Surprisingly, the answer is “No.” A claim form is not required.
The controlling legal authority as to when a DWC-1 claim form must be served is set forth in the California Supreme Court decision of Honeywell v. WCAB, (2005) 35 Cal. 4th 24, where the court identified two situations when a claim form must be served:
- when an employer is notified in writing by the employee or has knowledge of industrial injury or claim from another source.
- when the employer has actual knowledge of industrial injury or of a claim being filed.
In our example above, a claim form is not required because the irate spouse never mentioned filing a claim, nor did her statement about the heart attack being attributed to job stress and physical demands of work constitute “actual knowledge” of industrial injury, as opposed to “speculation.” The Supreme Court made it quite clear that the test used to trigger a duty to provide a claim form is when the employer is “actually aware of an industrial injury” and not when they “should have known” of its existence.
For our readers who are still skeptical, here are the exact words of the Board when addressing this issue on remand:
“The employer’s duty under section 5401 arises when it has been notified in writing of an injury by the employee (§ 5400) or has “knowledge” of the injury or claim from another source (§5402, subd. (a)); it does not arise whenever the employer learns of facts that would ‘lead a reasonable person to conclude with some certainty that an industrial injury . . . has occurred or is being asserted’ (Wagner v. Allied Signal Aerospace, (2001) 66 CCC 483, p. 489).”
In another case the Board wrote: “. . . mere supposition or possibility of such knowledge (of industrial injury) is not sufficient to trigger a duty to provide a claims form” (Scott v. Workers’ Comp. Appeals Bd. (2000) 65 CCC 1340 (writ denied).

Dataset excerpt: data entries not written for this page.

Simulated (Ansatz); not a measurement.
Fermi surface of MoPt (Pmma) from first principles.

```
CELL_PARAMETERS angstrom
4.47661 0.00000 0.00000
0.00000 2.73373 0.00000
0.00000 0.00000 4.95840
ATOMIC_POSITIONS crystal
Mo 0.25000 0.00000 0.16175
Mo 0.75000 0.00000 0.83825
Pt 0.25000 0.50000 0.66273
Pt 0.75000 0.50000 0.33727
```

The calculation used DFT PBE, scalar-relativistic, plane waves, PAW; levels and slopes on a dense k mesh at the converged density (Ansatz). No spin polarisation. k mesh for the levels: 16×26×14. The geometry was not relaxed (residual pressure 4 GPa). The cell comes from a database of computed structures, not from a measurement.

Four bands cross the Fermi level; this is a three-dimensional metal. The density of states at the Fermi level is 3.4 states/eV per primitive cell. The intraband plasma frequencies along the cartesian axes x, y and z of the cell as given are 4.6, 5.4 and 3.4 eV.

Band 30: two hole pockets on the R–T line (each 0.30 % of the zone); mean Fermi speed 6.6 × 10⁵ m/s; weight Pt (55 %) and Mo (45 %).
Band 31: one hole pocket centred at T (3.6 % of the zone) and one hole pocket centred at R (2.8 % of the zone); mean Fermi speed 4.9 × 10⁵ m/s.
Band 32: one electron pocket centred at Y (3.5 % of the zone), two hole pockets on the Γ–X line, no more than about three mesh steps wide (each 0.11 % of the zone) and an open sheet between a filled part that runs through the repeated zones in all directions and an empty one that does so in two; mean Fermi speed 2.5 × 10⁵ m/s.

With that said, it is vital that employers realize not every incident is a claim, nor does every incident trigger a duty to provide a claim form. What an incident may do however, is trigger a duty to conduct an investigation, the results of which may or may not require the eventual service of a claim form. We wish to emphasize that both the Supreme Court and WCAB have said there is no need to send out a DWC-1 Claim Form based on speculation that an industrial injury probably occurred. Unless there is actual knowledge of industrial injury, “don’t send out a claim form.”